Light This City – Terminal Bloom Review

May, 2011. A younger Mark Z. has just finished his junior year of college, reeling from adolescent crushes and mired in deep apprehension for the future. In this turmoil, nothing soothed the soul better than the rushing emotion and positive energy of bands like A Wilhelm Scream, No Trigger, and Heartsounds. Were they metal? Fuck no, but their intricate melodic punk was exactly what I needed at the time. This listening regime also had the unexpected consequence of reintroducing me to Light This City, a California melodic death quintet whose two founding members formed Heartsounds after City’s dissolution in 2008. Admittedly, my initial memories of City were limited — their 2006 album Facing the Thousand garnered a couple listens on my iPod, but overall the group was largely overshadowed by the Darkest Hours and Arch Enemys that dominated my listening that decade. Nonetheless, there’s always some pleasant nostalgia associated with seeing an obscure band from your past make a return, and that’s doubly true when that return is as excellent as Terminal Bloom.

Bloom is one of those albums where you’re not even sure where to begin because there’s just so much it does right. As a melodeath five-piece with a female vocalist, comparisons to Arch Enemy are inevitable, but City eschew Enemy’s pop formula trappings while simultaneously sounding much brighter. Vocalist Laura Nichol and drummer Ben Murray have evidently brought the spirit of Heartsounds with them, as these 10 tracks are positively brimming with the slick, catchy riffs and youthful vigor of that project. At the same time Nichol’s rasp is as acidic as any in the genre, spewing lyrics that remain grounded in personal struggles and emotional desperation. Much like Darkest Hour, there’s also the slightest whiff of metalcore present, along with an occasional old school thrash influence that betrays both their Bay Area origins and guitarist Ryan Hansen’s time in melothrash act Glacier Eater.

Of course, style means nothing without substance, and fortunately, City have plenty of both. Opener “Reality in Disarray” begins with classic flamenco guitars and harmonized leads before kicking into one of the best goddamn riffs I’ve heard this year. Combining melodeath urgency with classic metal bounce, this is one of those simple but brilliant riffs that sounds like it should have been written 30 years ago, and it turns out to be only a prelude for the nimble guitars and massive licks in the rest of the track. Personal favorite “A Grotesque Reflection” continues the great songwriting with a mid-paced verse melody whose sheer liveliness makes it sound almost danceable, while “Dormant Tide” evokes a sunnier version of Revocation with its vibrant call-and-response riff and huge closing leads.

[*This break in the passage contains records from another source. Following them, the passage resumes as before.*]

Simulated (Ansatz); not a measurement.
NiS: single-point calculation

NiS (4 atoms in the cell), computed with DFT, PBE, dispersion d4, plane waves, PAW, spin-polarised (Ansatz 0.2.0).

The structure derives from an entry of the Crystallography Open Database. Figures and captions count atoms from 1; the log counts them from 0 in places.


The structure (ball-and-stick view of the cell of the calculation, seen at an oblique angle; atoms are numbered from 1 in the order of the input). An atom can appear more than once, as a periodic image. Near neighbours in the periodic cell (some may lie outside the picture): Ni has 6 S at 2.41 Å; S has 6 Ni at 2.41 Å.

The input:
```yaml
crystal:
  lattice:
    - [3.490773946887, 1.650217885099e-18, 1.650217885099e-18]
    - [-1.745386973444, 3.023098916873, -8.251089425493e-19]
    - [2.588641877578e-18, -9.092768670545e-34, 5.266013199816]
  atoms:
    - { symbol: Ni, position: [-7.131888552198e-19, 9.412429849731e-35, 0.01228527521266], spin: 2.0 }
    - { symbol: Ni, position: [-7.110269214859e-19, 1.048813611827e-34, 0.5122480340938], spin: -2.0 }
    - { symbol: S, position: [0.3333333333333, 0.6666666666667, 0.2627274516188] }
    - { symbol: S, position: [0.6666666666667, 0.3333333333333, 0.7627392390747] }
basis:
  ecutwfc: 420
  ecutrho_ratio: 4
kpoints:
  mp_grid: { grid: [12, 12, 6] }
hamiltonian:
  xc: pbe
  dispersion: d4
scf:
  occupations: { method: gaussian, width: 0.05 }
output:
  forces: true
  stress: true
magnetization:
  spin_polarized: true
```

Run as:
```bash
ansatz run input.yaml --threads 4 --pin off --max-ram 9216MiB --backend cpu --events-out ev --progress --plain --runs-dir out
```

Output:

Highlights are everywhere, from the stormcloud opening of the title track to the playful twirling of “The Wake of My Will” to the ornate early In Flames influence of closer “Wild Heart.” With an average track length of just three-and-a-half minutes, the songs themselves are likewise packed with ideas that dart swiftly from one to the next without ever sounding disjointed. Part of this cohesion is due to Murray’s tight drumming, which deftly shifts between blasting and galloping thrash beats with a relentlessness that calls to mind The Black Dahlia Murder. Yet in terms of sheer conviction, no one matches Nichol, who screams like Bloom is the only album she’ll ever be able to perform on in her life. Her intelligible and passionate rasps make her sound like she believes every last syllable and wants you to believe them, too.

Really, the only negative is that the outstanding first half causes the second to sag a bit in comparison, but even that’s minor. The 32-minute runtime ensures things never get boring, and although the notorious Zach Ohren production job is a tad loud, it’s hard to complain when the clean and polished sound fits so well. Five albums in and a decade’s time off were apparently exactly what Light This City needed to return stronger than ever, and in an era when a lot of mid-00s bands are staging their comebacks,1 none have matched the beaming emotion and songwriting prowess displayed on Bloom. This is the ‘feel good’ extreme metal album of the summer, one of the best albums of the year thus far, and proof positive that regardless of whether they’re playing punk or melodic death metal, these California kids know how to make music that’ll no doubt resonate for years to come.


Rating: 4.0/5.0
DR: 6 | Format Reviewed: 320 kbps mp3
Label: Creator-Destructor Records Official | Bandcamp
Website: facebook.com/light-this-city
Releases Worldwide: May 25th, 2018

Show 1 footnote

  1. Through the Eyes of the Dead, The Agony Scene, even fucking Hopesfall have a new album coming out this summer.